5  Auxillary Data and Regression Estimation

Overview

This lesson discusses when and how to use regression estimation. An example of using regression is given. Then we compare the regression estimate by simply using the sample mean, not taking advantage of the auxiliary information. To illustrate that one has to choose the right model, we use the ratio estimate for the example even though the condition for using the ratio estimate was not satisfied. And, not surprisingly, the ratio estimate performs poorly since it is not the appropriate model for that data set.

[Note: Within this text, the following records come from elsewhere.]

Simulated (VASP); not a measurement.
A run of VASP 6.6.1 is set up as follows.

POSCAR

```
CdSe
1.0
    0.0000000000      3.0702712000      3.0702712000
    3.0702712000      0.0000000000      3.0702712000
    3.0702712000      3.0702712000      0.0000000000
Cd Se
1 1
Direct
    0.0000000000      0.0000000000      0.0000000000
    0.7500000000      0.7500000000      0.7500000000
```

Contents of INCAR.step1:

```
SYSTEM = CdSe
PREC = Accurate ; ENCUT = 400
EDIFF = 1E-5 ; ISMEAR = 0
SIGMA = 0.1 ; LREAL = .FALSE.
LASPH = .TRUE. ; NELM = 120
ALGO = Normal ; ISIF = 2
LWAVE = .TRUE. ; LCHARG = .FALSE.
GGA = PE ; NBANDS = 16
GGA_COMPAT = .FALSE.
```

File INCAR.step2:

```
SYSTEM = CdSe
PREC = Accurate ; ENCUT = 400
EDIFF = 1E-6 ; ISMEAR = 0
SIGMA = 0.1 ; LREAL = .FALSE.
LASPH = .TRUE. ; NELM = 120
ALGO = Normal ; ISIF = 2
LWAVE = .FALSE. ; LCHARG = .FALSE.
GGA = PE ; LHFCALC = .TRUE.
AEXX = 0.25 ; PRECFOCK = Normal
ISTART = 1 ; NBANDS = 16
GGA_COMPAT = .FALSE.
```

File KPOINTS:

Lesson 5: Ch. 8.1 of Sampling by Steven Thompson, 3rd Edition.

Objectives

Upon completion of this lesson you should be able to:

  1. Identify the appropriate reasons and situations for using regression estimates,
  2. Assess the conditions to determine whether it is appropriate to use the regression estimate,
  3. Compute the regression estimate and its estimated variance,
  4. Compute confidence interval based on regression estimate,
  5. Compare the performance of the regression estimate and the expansion estimate, and recognize that the regression estimate outperforms the expansion estimate when the auxillary data is useful, and
  6. Compare the performance of the regression estimate and ratio estimate, and recognize that the regression estimate outperforms the ratio estimate when the condition for using the ratio estimate is not satisfied.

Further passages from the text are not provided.